Smith said that as a woman serving in the military in recent years, she's been insulated from some of the gender gaps that exist in the civilian world.
"My paycheck is the same as (a male service member's) paycheck and has been throughout my career," she said. "I've had mentors from the time I was a lieutenant -- my captain mentored me, my XO, my company commander, and so on all the way through my career. Industry has not had that."
Smith said that she also had to thank many of her female mentors, some of whom did suffer from gender stereotyping during integration of women into the regular Army. One of her battalion commanders who began service in the Women's Army Corps told her as a woman in the military, it was difficult to have a family.
"She accepted that she would not have a husband or children because she wanted to devote herself to the United States Army," Smith said. "And she did."
Today, women like Smith are more accepted as military leaders who are also wives and mothers. Smith and her husband have four children.
However, Smith said the country still has gaps to fill where acceptance of women is concerned. During her first summer training at ICAF, the nearly 100-member faculty was going through its constructive criticism from students to determine what were valid concerns.
"In the midst of that discussion, a retired Navy captain stood up and said, 'Gentlemen, you get criticized for not moving around the room enough and I get criticized for my shoes,' and that shocked me," Smith said of the fellow female colleague.

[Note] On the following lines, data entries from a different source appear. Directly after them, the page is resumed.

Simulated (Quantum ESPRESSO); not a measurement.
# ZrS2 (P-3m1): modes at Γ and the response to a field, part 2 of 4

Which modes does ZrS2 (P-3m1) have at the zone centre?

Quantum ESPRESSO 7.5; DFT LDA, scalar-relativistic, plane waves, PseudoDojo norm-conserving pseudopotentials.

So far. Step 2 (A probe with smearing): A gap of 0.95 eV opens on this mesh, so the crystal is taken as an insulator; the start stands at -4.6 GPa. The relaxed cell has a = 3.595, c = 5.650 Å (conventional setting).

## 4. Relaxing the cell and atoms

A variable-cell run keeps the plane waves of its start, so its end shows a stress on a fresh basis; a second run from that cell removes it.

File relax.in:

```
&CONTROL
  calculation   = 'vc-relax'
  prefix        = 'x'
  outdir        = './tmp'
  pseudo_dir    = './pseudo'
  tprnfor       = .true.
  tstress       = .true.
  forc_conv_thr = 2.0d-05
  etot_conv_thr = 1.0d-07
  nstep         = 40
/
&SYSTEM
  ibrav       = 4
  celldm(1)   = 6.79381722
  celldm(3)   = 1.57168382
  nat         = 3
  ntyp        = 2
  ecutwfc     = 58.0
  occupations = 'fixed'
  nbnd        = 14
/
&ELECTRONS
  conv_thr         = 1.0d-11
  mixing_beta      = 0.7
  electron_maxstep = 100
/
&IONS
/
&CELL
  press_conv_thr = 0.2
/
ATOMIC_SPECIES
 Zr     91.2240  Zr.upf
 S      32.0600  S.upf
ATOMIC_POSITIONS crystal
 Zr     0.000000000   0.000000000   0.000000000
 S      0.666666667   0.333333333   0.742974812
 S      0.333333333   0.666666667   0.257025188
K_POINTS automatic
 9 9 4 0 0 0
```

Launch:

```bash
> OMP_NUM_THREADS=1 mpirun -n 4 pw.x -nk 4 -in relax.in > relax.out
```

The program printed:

She said that although nearly 60 percent of the college graduates in the nation are women, only 20 percent of the college students obtaining degrees in science, technology, engineering and math are women. Only 14 percent of the Fortune 500 companies are led by women, Smith said, and only 14 percent of women are in the military.
Smith said in the future, embracing women as equals should be done in a manner that is not divisive. She viewed the women's liberation movement in the 1960s and 70s as such because it taught women that they could achieve success without men, and that traditional roles of being a wife and mother were negative things.
"So rather than showing men were partners, they created divisiveness and women's groups -- professional women's groups -- were looked at as a threat," Smith said.
Citing women like Margaret Corbin, a woman who fought alongside men in the American Revolutionary War, and her own family members who began education programs for women in Appalachia, Smith said men and women can be equal partners in the future United States.
"America drew to itself a very special kind of woman," she said. "Women who were willing to endure grueling conditions to get here, and once they got here, to work side-by-side building, growing, raising children, working hard as partners with their men."